The case against social media is stronger than you think

Reactions to the Essay Itself

  • Many commenters bounced off the piece due to its extreme length, academic tone, and self-conscious “long essay” framing.
  • Some criticized jargon (“epistemic”, “putative”) and “X-is-worse-than-you-think” clickbait style.
  • Others argued that long-form argument is appropriate for a complex topic, but still wanted tighter editing.

Algorithmic Engagement vs. “Social Media”

  • A recurring theme: the real problem is algorithmic, engagement-maximizing feeds, not online discussion per se.
  • Engagement optimization is seen as inevitably favoring outrage, extremism, and “trash” over nuance and sanity.
  • Several contrast this with older models: chronological feeds, forums, mailing lists, and HN-style sites where everyone sees roughly the same thing.

Polarization, Racism, and Historical Context

  • Strong disagreement over whether social media meaningfully increased polarization or merely exposes long-standing divides.
  • One camp: racism, propaganda, and political hatred long predate social media (Jim Crow, Willie Horton, RTLM in Rwanda, Nazi/Soviet propaganda); social media is just another channel.
  • The other camp: algorithmic feeds add “fuel to the fire,” accelerate radicalization, and create echo chambers, even if they didn’t create the underlying animus.
  • Some argue social media also breaks mainstream-media monopolies and surfaces suppressed viewpoints (e.g., Gaza coverage), so it both amplifies propaganda and counters it.

Anonymity, Identity, and Responsibility

  • One side: full anonymity is “a weight society cannot bear,” enabling harassment, bots, and extremism at massive scale.
  • Others counter that plenty of abuse happens under real names, and anonymity is crucial for dissenters, vulnerable groups, and whistleblowers.
  • Several suggest the core harm is less anonymity than recommender systems and the permanence/indexing of everything said.
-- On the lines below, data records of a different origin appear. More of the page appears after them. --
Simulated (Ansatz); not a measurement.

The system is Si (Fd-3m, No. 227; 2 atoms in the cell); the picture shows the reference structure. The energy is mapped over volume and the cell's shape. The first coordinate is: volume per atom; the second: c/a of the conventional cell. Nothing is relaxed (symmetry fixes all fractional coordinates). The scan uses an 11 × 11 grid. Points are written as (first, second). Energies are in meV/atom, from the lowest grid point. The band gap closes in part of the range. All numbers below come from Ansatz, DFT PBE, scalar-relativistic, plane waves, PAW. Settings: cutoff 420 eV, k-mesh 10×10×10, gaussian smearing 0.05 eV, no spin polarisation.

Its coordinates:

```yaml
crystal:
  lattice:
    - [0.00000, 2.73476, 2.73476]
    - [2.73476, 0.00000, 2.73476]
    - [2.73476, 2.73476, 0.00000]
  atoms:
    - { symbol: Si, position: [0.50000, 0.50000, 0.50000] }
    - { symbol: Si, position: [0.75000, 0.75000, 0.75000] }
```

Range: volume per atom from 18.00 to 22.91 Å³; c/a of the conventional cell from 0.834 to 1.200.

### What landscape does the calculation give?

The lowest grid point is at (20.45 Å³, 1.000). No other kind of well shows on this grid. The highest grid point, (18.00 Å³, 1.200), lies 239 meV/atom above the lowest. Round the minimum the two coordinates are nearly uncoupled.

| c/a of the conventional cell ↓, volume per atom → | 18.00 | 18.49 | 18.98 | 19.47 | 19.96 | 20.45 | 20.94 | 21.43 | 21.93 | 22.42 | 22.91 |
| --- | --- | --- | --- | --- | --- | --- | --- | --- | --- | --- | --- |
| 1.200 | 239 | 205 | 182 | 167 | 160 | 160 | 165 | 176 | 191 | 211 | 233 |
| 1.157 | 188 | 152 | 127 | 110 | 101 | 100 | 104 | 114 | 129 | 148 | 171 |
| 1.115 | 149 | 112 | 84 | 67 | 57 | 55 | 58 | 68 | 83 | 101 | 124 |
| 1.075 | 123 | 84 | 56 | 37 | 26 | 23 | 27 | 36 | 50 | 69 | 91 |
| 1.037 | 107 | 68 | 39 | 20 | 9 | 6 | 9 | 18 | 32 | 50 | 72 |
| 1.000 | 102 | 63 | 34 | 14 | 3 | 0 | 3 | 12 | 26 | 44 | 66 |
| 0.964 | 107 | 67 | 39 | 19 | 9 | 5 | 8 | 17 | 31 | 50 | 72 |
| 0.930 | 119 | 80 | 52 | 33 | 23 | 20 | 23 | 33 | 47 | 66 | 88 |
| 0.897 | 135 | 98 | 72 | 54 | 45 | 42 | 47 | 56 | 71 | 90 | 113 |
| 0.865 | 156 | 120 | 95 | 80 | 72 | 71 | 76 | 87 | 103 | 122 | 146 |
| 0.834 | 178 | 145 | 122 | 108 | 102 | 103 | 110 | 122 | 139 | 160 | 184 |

Evidence, Regulation, and Moral Framing

  • Some distrust “social media panic,” seeing cherry-picked studies and status-quo shilling; they want clearer causal evidence, noting mixed or context-dependent research results.
  • Others say the research is already overwhelmingly negative, especially for youth, and compare platforms to cigarettes or pollution.
  • Proposed interventions include: banning or sharply restricting ads, especially political; liability for algorithmic promotion of harmful content; age limits; open, auditable recommendation algorithms; or even treating social media access like a regulated vice.

Individual Experiences and Alternatives

  • Multiple people report feeling dramatically better after quitting or severely limiting mainstream social platforms.
  • Smaller, topic-focused, or federated spaces (forums, Mastodon, curated Discords, HN) are often perceived as healthier, though some warn they can become echo chambers.